We caught up with Sean Kelly at a training camp for his An Post-Chain Reaction Cycles professional team where he gave us some tips on how to tackle bad weather when you want to get out on the bike…
1. Just do it
Nobody likes waking up and seeing horrible weather outside. As a cyclist it’s more dangerous riding in wet conditions — and for some people it can be a real mental battle just to go out.
As a rider who could handle wet and cold conditions, my morale didn’t take a big dive if I saw bad weather. I suppose that coming from Ireland I was used to it — and that should apply to all riders from our group of islands: get out there and get used to it.
2. Adapt your riding
You should ride differently in wet conditions, with more caution, and fuel differently. On a cold, wet day you’re not inclined to drink as much, especially if you just have the usual energy drinks, so have a hot drink available.

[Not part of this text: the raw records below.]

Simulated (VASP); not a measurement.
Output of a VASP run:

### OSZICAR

Keep eating every 15–20 minutes, little and often. In the wet and cold it can pay to eat a bit more early on, as you can be in danger of getting cold later, when it’s harder to get food down. It’s also harder to eat in gloves!
3. Get the right kit
Today’s winter cycling clothing is amazing. Jerseys for cold conditions are so light, and you can get into the pockets for your food easily. In the past you would have been wearing two or three jerseys and when you went for a pocket you’d end up in the wrong one, wanting to be in the one of the jersey underneath. Modern clothing helps make bad conditions more bearable.
4. Know your limits
In icy conditions you have to be very cautious because it’s very dangerous. It pays to look at the weather forecast and plan ahead. Maybe you can go out later in the day when it has thawed out, or perhaps consider training indoors.
5. Run to the sun
Specific training exercises, such as 10-minute efforts, sprints or time trials, are easier to do in good conditions. It’s why you see everyone out in Calpe in Spain, or Mallorca.
With the price of flights, it’s so easy, and cheaper than living at home where you’d have to pay for food and heating. For sportive riders, just come out and ride your bike for the week, but don’t overdo it or you won’t get the benefit.